By Emmanuel Aziken, Political Editor
Some Nigerians who stayed up early on Thursday morning to watch the feisty debate between Donald Trump and Hilary Clinton would have been amazed at the fury the two presidential candidates engaged themselves over nominations to the Supreme Court.
Both candidates painted drastically opposite pictures of the kind of court they would project in the event of victory in the forthcoming presidential election.
This contest of wits over the ideological slant of the Supreme Court in America is presently seen in the refusal of the Republican-controlled Senate to consider President Barack Obama’s nomination of Judge Merrick Garland to replace Justice Antonin Scalia who died last February.
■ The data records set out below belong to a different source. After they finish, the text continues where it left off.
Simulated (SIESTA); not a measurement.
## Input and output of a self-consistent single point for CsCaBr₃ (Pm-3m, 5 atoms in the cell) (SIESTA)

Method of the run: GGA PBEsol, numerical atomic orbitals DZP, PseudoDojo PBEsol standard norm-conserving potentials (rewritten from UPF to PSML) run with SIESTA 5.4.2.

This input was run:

That nomination has been stood down by the Senate on the premise that President Obama should not alter the ideological balance of the court in an election year.
But the Democrats who are eager to rush through liberal policies can hardly wait. Indeed, for some of them, the death of Justice Scalia was an opportunity to erode that branch of jurisprudence inclined to textualism and originality of the Constitution that Scalia stood for.
The dithering procrastination by the Republican Senate in considering Obama’s nominee to replace Scalia underlines the degree of ideological conflict between the dominant political parties in that country.
It is, however, noteworthy that such ideological conflicts are totally absent in Nigeria. It is as such not surprising that President Muhammadu Buhari’s two nominations to the Supreme Court on October 11 were cleared within ten days.
In making the approval, it is noteworthy that no public hearings were conducted to appraise public perception of the two new justices. Indeed, it is shocking that Supreme Court justices who give pronouncements that in effect could upturn the interpretation of the constitution are in these shores easily passed through with little scrutiny.
Such cavalier appraisal of the nominees into the Supreme Court may have partly contributed to what is now generally regarded as the greatest attack on the judiciary in the nation’s history.
The raid on the houses of Supreme Court justices and judges of lower courts is in the view of some, a great desecration of the judiciary and a violation of the hallowed principle of separation of powers.
While the process employed by the security operatives in raiding the houses of the judges remains debatable, only a few have argued against the propriety of bringing the much-needed cleansing to the temple of justice.
Judges who call black white and call white black are the greatest threat to the nation’s democracy. They should be brought to account, not just by dismissal as the National Judicial Council, NJC, is wont to, but by punitive actions that should show deterrence.
However, the unfolding inquisition in the temple of justice has also thrown up issues of bias. In nearly all cases, the justices that have been “indicted” were those who allegedly gave judgments that did not favour the ruling party. Two Supreme Court justices have now come out to openly accuse two serving ministers of trying to influence them to twist justice to favour the ruling All Progressives Congress, APC, accusations that have been strongly denied by the two men.
Rotimi Amaechi, one of the two ministers so named was himself a beneficiary of a judicial uprising against what was alleged an attempt by the Olusegun Obasanjo administration to intimidate the Supreme Court.
When in 2007, Senator Ifeanyi Ararume emerged as its governorship candidate for Imo State and the powers in the party resisted him, he went to court which upheld his claim forcing an angry President Obasanjo to openly declare that instead of presenting Ararume that the PDP would back Ikedi Ohakim of the Progressive Peoples Alliance, PPA. Obasanjo’s effort was in effect to frustrate the judgment of the court.
Given that Amaechi’s governorship bid faced a similar K-leg problem, as Obasanjo called it, the justices of the Supreme Court it was claimed at that time waited for Obasanjo to take his exit from office. Two weeks after he left, they shoved his Man-Friday, Andy Uba out of the Anambra Government House and four months later, affirmed Amaechi as governor. That for the justices was their retribution.
After two bloody civilian Commanders-in-Chief, the justices of the Supreme Court now have an even more unorthodox soldier president to tackle with.